Agentic software delivery governance
Useful for
Introduction
Agents used by the delivery team need a different governance model from AI models embedded in the product. Delivery agents may not be part of the customer-facing service, but they can still create risk because they may read code, write code, inspect logs, summarise documents, generate infrastructure changes or draft customer-facing material.
The company should decide what delivery agents are allowed to see and do. There is a big difference between an agent summarising public documentation and an agent reading production logs, customer data, secrets or incident records.
Delivery boundaries
Useful boundaries include:
- Which agent tools can be used by staff.
- Whether source code can be shared with external AI services.
- Whether customer data or PII can be used in delivery prompts.
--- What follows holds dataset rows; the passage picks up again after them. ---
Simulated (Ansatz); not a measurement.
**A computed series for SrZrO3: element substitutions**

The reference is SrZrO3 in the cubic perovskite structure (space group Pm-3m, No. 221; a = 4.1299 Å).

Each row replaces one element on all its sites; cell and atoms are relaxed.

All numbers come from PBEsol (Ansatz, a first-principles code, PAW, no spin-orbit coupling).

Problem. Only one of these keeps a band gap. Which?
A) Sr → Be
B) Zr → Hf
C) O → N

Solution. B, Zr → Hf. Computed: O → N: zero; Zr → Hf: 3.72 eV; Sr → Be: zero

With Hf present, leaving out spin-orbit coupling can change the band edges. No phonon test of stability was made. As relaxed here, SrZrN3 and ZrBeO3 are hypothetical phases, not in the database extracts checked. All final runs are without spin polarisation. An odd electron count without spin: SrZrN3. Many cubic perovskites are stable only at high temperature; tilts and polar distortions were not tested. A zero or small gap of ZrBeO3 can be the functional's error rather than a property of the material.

- Whether production logs can be pasted into an agent.
- Agent access to repositories and documentation.
- Agent access to secrets.
- Whether delivery prompts are retained and where.
- How agent-generated code, infrastructure or policy changes are reviewed.
- How decision records help agents understand context.
Review and accountability
Agent-generated work still needs human accountability. If an agent writes code, changes infrastructure, drafts a policy or suggests a customer response, a person should own the decision to accept it.
The review model does not need to be heavy. It should be clear:
- What can an agent do without approval?
- What requires pull request review?
- What requires a human decision record?
- What must never be delegated to an agent?
- How are mistakes traced and corrected?
For software delivery, the key principle is that agents can accelerate work but should not silently change the control position. Code still needs review. Infrastructure still needs traceability. Security compromises still need decision records. Production changes still need an accountable owner.
Why decision records matter
Agents are only useful if they can understand context. Source-controlled decision records give agents and people the same memory: why Azure was chosen, why the POC is throwaway, why a security compromise was accepted, and what must be revisited before Pilot or Production.
Without decision records, agents infer intent from code. That is fragile. The code shows what exists; the decision record explains why.
How this evolves as the company grows
- At POC, keep agent-assisted delivery visible: record prompts, generated changes and review notes where they affect code or infrastructure.
- At Pilot, make sure agent changes are traceable through repositories, pull requests and release notes because external users may be affected.
- At Production, agent output should support controlled change rather than bypass it: approvals, rollback evidence and release quality still matter.
- As the company scales, use agents to monitor delivery drift, dependency risk and repeatability, while keeping people accountable for accepted risk.
What an agent should look for
- Are agent-generated changes traceable?
- Is human accountability clear for accepted risk?
- Can delivery evidence be reviewed later by people and agents?
What good looks like
The company can explain the decision, show the evidence behind it and identify the next point where the control needs to mature.